Ichetucknee Springs State Park in North Florida
Ichetucknee Springs State Park is both well known and totally unknown. To residents of north Florida and the Panhandle, it’s legendary. But as you go further south in Florida, fewer and fewer people have heard of it. And by the time you get to South Florida, people say “what?”.
And they don’t know how very much they are missing!
Long lazy tubing down a crystal-clear river. Picnics in the cooling shade of trees. Walks on the nature trail. And testing the waters at the Blue Hole, a first-magnitude spring.
Sound interesting? Let’s head off to Ichetucknee then.
Where is Ichetucknee Springs State Park?
It’s located in North Florida, near Ft White. The closest cities of decent size are Jacksonville (to the east), Tallahassee (to the west) and Gainesville (to the south).

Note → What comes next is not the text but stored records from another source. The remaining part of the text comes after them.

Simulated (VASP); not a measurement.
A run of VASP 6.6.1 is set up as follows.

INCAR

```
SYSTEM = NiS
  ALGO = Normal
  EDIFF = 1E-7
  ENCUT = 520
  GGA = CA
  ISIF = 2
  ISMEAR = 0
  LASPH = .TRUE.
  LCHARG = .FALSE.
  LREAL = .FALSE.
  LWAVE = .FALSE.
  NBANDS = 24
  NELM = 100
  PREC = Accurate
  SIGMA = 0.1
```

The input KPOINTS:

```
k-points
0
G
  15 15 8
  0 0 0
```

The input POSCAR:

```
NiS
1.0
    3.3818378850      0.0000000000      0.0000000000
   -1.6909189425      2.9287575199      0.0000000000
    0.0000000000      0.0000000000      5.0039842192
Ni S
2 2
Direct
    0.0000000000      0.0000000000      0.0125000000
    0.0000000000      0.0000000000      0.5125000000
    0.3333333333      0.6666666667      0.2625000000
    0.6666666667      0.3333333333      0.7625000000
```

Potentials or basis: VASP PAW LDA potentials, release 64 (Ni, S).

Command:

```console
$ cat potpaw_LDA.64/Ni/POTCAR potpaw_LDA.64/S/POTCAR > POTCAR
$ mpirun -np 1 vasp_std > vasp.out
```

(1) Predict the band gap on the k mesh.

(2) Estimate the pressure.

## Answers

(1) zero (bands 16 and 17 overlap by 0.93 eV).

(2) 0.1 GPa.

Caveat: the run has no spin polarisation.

- From Jacksonville: Take 10 west to US 90 exit, follow 90 to Lake City to 41 south, follow 41 south to SR 47 south, follow park signs.
- From Tallahassee: Take US 27 south and follow signs, or take I-10 east to I-75 south to exit #423 (old exit #81), take SR 47 south, follow park signs.
- From Gainesville: Take US 441 north to High Springs, US 27 north to Fort White and follow signs, or take I-75 north to exit #399 (old exit #78), take US 441 north to High Springs, US 27 north to Fort White, and follow signs.
Springs – Tubing, Canoeing and Kayaking
If you’ve never done tubing, picture strolling to the launch area with inner tube in hand. Sit down on it, get comfy and push off and let the current carry you down the river.
The water is spring water, so it’s naturally crystal-clear and you can see the fish and the grasses and the like if you look down.
Looking up, you see the trees that bend their branches over the river and sunshine. Blue skies or puffy clouds, either way makes for a wonderful ride.
And it is quite a ride, too — it takes anywhere between 1.5 and 3.5 hours to ride down the Ichetucknee, depending on which entrance you’re starting from.
Note: You cannot rent tubes inside the park — you must bring them in from outside. There are a lot of tube rental places by the side of the road leading up to the park, though, so it’s really easy to get one.
However, between Memorial Day and Labor Day, you can rent a canoe inside the park. Outside of those months, you will have to bring your own canoe if that is what you’d like to do. And something else to note: outside of the summer season, if you wish to launch a canoe or kayak from the north entrance, it must be Coast Guard certified.
And just one more thing about the summer — there is a tram service that goes between the parking area and the springs. Off-season, there is no tram — you have to make your own arrangements for getting yourself and tube/boat back to where you need.
Take a Hike
There are some nature trails you can hike down, but the best one leads to the Blue Hole (about 1/2 mile). This is a magnificent spring (photo at the top of this post) that pours its water into a little lagoon-ish area.
However, there are two other trails as well:
- Trestle Point Trail: Around 3/4 of a mile long, this follows beside the river.
- Pine Ridge Trail: This features a sandhill ecosystem, with its towering longleaf pine and wide open vistas. This trail is around 2 miles long.
Note: all three of these trails are at the north entrance.
One Park – Two Entrances
There are two entrances to the park — north and south.
The north entrance is open for tubing from May through September, and if you tube down it, you’ll have a lazy 3 to 4 hour trip.
From the south entrances (which is open all year long for tubing), the trip downriver is around an hour and a half.
During the summer months (and especially weekends in the summer), this is a very popular park. If you show up late morning or early afternoon you may find the park closed at the north entrance. They do this to help protect and preserve this wonderful piece of natural Florida.
Other Things to Do at Ichetucknee Springs
Of course you can picnic, but you can also camp in the adjacent campgrounds. There is a food concession at the south entrance, but no food concession at the north entrance.
You can swim in the springs, but only experiences swimmers should go into Blue Hole, because of the extremely strong current.
You can also scuba dive in Blue Hole if you are cave-certified.
That’s it for now. Hope you get to go to Ichetucknee Springs, even if it’s only to see something truly amazing!